Tight loop while trying too manage consistencyTest topic #182

SamBarker · 2023-09-20T23:10:40Z

Please use this to only for bug reports. For questions or when you need help, you can use the GitHub Discussions or use the community Slack chat.

Describe the bug
The test suite sometimes gets itself into a state where it logs the following ad nauseam.

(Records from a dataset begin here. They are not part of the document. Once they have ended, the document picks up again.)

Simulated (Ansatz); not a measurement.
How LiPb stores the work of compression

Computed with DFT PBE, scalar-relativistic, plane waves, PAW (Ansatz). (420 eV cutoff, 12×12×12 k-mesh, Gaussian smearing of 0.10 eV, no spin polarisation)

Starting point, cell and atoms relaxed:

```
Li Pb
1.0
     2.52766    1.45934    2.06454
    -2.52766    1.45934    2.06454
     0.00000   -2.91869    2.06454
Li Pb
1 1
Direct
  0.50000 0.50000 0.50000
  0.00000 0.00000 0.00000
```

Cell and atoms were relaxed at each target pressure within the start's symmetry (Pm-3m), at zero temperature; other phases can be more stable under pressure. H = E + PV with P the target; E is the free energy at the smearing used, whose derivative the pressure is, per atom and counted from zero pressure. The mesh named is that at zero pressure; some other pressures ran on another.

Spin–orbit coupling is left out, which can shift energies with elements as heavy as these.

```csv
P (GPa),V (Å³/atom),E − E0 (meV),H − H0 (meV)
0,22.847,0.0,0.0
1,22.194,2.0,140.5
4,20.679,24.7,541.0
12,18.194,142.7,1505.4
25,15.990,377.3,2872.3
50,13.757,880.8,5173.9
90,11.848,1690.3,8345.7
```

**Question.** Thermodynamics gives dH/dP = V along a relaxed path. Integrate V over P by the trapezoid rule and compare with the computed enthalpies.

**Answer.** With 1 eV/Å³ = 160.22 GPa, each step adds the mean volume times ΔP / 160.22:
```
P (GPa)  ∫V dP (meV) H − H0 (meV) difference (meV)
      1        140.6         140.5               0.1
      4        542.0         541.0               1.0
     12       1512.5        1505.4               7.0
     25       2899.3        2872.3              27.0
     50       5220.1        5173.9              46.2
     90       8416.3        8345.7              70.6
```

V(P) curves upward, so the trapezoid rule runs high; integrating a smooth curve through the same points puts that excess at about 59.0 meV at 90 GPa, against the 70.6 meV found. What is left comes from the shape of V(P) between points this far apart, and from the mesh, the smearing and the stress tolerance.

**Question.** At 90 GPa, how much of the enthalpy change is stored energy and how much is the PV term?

2023-09-20 23:06:10 WARN  io.kroxylicious.testing.kafka.common.Utils:214 - Failed to create topic: __org_kroxylicious_testing_consistencyTest due to org.apache.kafka.common.errors.TimeoutException: The AdminClient thread is not accepting new calls.

The following stack trace is also logged regularly and is probably more indicative of the underlying cause.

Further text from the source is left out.